Snom’s Successes In SIP Endpoint Market

Opinion
Apr 22, 20092 mins

Snom, developers of SIP endpoints and VoIP products made two large announcements this week, proving that the company is accelerating it’s growth in the SIP endpoint space. First, on April 21st, Snom announced that its entire SIP endpoint product suite will be available on the GSA (General Services Administration) contract, making the product line available for purchase by US government agencies, or GSA buyers.

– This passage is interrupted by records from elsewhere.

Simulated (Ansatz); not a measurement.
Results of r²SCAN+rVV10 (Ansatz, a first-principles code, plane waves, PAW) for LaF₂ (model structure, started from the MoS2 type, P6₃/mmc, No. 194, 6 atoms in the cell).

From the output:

GSA buyers can now easily incorporate snom’s unique value of advanced security features, interoperability on many platforms, and industry leading IPv6 capability with the snom 820 VoIP phone and the broadly used snom3xx series. Besides the highly functional SIP desk phones, the company has the snom m3 DECT mobility phone and the innovative snom MeetingPoint wideband SIP conference phone. For more advanced communications, snom phones can support unified communications solutions such as Microsoft® Office Communications Server 2007 R2. snom’s SIP phones provide significant savings to help stretch the federal budget; creating viable remote worker options with VPN while operating with reduced costs as the most energy efficient, green VoIP phones. (Snom Press Release) In other Snom news this week, the company received the TMC 2008 Product Of The Year Award for its Snom OCS Edition product.
“The snom OCS Edition provides snom VoIP phone users with a seamless unified communications experience enabling them to leverage the full capabilities of Microsoft® OCS productivity enhancing features from their desktop phone,” said Michael Knieling, snom’s Executive Vice President of Marketing. “We are honored to be recognized by TMC® and Unified Communications magazine for our achievements in unified communications innovations with the snom OCS Edition.” (Snom Press Release) The SIP endpoint market is becoming highly contested, and is expected to continue growth in 2009. New feature sets, lower prices, and increased potential for interoperability are the expected “points of competition” for the market in the second half of 2009.